Accessory Dwelling Units (ADUs) are small homes in back gardens, sometimes called granny flats. They can be built in many parts of America and in New Zealand. In places such as California, homeowners can apply for a permit to construct small, visually unobtrusive homes that they can then use for their own family or rent out. ADUs have proven to be highly effective at increasing rental supply: ADUs accounted for 21% of Los Angeles’ new rental homes built in 2021. ADUs could work here in Ireland too, wherever a homeowner has a neglected part of a large garden, a disused old garage, or other wasted space. ADUs could help tackle Ireland’s housing crisis.

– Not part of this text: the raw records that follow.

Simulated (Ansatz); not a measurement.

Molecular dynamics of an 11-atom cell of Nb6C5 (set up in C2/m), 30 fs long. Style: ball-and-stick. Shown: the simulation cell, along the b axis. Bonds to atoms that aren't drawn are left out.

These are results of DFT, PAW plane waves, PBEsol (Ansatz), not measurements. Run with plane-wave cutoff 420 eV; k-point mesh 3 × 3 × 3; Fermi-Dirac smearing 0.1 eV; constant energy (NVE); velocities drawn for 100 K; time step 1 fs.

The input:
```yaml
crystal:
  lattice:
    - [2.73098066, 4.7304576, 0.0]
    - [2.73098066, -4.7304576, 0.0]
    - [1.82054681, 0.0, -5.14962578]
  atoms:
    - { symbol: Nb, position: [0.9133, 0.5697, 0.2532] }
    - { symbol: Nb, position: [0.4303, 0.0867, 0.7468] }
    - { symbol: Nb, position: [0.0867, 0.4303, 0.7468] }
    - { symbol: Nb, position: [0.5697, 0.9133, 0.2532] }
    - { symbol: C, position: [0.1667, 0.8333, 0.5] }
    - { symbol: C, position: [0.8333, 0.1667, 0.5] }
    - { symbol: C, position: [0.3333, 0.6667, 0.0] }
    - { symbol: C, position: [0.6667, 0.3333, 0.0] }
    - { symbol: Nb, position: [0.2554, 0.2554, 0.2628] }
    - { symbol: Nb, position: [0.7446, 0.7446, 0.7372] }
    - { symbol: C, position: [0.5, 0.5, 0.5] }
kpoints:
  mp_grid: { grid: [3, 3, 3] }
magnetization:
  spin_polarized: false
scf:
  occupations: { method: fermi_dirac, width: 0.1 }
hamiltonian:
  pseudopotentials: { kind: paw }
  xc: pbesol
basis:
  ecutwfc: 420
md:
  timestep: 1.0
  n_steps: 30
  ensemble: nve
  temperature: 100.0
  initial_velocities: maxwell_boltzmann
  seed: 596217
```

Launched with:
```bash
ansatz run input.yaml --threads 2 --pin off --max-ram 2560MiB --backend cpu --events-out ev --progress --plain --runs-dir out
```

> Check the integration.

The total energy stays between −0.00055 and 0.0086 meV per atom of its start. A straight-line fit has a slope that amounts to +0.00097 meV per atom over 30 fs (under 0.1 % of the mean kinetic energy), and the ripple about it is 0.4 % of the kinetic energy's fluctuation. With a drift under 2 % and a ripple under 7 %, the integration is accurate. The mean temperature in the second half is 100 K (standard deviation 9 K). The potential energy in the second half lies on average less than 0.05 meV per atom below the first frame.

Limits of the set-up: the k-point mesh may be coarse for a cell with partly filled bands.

By allowing ADUs up to a limited size, subject to a fast permitting procedure each homeowner could add an unobtrusive, low cost new home for their own family or to be rented out.
- A quick solution
Permission is granted quickly, which will start to address the housing crisis much faster than with other proposals.
- Easy to build
Ireland could pre-approve national standards for ADUs, which could then be bought off-the-shelf at much lower cost. In the USA, we see modular ADUs which can be built in less than two months. Legalising ADUs in Ireland could see a similar new industry emerge.
- Creating win-wins
ADUs are small-scale and visually unobtrusive, so they avoid many of the concerns raised by large-scale development. They can provide a steady income stream for homeowners who do not need them for their own family. Because of their low cost to build, ADUs could be cheaper and more accessible than Ireland’s existing, over-stretched housing stock.